Elevate Difference

Trailer Girl: And Other Stories

One of my favorite short story collections of all time is Black Tickets, a masterpiece written by Jayne Anne Phillips in the 1970s. So hauntingly poetic and impressive were these stories written about rootless misfits by a young and relatively unknown writer that a giant of the short story genre, Raymond Carver, contributed a blurb to the book’s back cover. He wrote: “These stories of America’s disenfranchised are unlike any in our literature. She is an original, and this book of hers is a crooked beauty.”

A ‘crooked beauty’ is also what the sixteen mostly short-short stories in Svoboda’s Trailer Girl conjure up in word pictures. Written in the style of dreamy prose poems about the alienated and edgy lives of the walking wounded, these stories shimmer and dazzle with an intensity that sometimes creates the feeling of the world as a floating, melting cloud of illusion.

In the title novella, a woman is obsessed with the idea there’s a wild child living in the gully near the trailer park where she lives but nobody believes her. Is the wild child a figment of her imagination to help her deal with the sexual abuse she suffered as a child? The other trailer residents ignore her—until there is a murder.

In “Psychic” a clairvoyant suddenly discovers her client is a murderer and then proceeds to exploit him. In “Lost the Baby,” an alcoholic couple black out and can’t remember where they dropped off their child. In “Sundress” two kicked out foster children move into a house while the owners are away on vacation and pose as house-sitting relatives. For a little while, they pretend they have a home to call their own and are blissfully happy.

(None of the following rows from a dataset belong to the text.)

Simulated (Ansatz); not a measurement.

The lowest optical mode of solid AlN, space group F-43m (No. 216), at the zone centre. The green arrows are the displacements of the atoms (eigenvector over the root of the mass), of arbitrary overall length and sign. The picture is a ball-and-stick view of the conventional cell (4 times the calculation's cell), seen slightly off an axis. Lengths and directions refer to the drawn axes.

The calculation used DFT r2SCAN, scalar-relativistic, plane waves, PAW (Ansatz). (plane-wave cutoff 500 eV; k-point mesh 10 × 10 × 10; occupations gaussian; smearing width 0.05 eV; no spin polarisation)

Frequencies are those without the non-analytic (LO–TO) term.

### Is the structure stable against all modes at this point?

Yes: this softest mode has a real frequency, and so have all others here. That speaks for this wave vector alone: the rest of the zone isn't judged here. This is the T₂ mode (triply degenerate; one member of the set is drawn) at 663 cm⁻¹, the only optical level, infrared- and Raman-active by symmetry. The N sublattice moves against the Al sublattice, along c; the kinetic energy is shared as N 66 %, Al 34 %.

Models of compression, these short stories are each skillful dramas about the lives of those on the dark side of the American dream. The style is a searing and cutting edge exploration of the long lasting effects of abuse and loss. For those who like elegantly poetic stories, Svoboda’s the real deal: a writer’s writer who unflinchingly makes us see with an almost hallucinogenic double-quick timing. Her brilliance will leave you breathless.